|RADAR REFLECTIVITY PITFALLS
METEOROLOGIST JEFF HABY
Below is a list and explanation of radar reflectivity pitfalls:
1. Earth's curvature- The Earth's curvature causes more of a storm to be unsampled the further the storm
is from the radar site. This makes it more difficult to detect accurate VIL values and mesocyclonic
circulations at long ranges from the radar.
2. Topography- Elevated terrain can increase
ground clutter and
anomalous propagation. Valley regions
are not sampled if the radar is on the other side of elevated terrain.
3. Unusual temperature gradients- Strong
inversions and other strong temperature lapse rates will
refract the radar beam atypically. This will result in echo height errors, can increase ground clutter
in the case of inversions, and can causes sampling errors of storms.

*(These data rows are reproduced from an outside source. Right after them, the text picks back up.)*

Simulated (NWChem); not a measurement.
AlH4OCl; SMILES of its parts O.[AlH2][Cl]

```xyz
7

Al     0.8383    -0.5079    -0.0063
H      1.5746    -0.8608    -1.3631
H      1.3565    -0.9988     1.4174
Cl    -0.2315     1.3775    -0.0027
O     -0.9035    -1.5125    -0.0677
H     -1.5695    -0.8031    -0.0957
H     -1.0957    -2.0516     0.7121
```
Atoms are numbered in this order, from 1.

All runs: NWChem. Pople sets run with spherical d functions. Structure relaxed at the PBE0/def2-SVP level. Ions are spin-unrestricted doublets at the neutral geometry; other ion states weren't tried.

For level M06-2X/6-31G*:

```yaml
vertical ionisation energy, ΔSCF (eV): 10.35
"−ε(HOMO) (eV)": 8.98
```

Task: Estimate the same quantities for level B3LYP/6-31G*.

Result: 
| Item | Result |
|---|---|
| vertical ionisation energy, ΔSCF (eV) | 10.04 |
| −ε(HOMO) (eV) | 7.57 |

4. Ground clutter- Overestimates precipitation intensity for echoes near the radar site. Ground clutter
will be reduced by using a higher tilt angle. Ground clutter also tends to be less when the lower
troposphere is unstable.
5. Beam spreading- The resolution of range gates decreases as range from the radar increases. Precipitation
areas will look bigger and pixilated at the longer ranges.
6. Attenuation- Radar beam is less powerful as it moves into the longer ranges from radar as the radar
beam moves through precipitation areas that scatter away the beam progressively as it moves away
from the radar. This causes an underestimation of echo intensity at the long radar ranges.
7. Unsampled regions- The cone of silence (cone created immediately above radar bounded by rotating
highest tilt angle used 360 degrees) is not sampled. The regions below lowest tilt angle is also
8. Location of precipitation- Position of precipitation aloft may not be position precipitation
strikes the Earth's surface.
9. Virga- Often much of the light precipitation that shows on radar
evaporates before reaching the ground.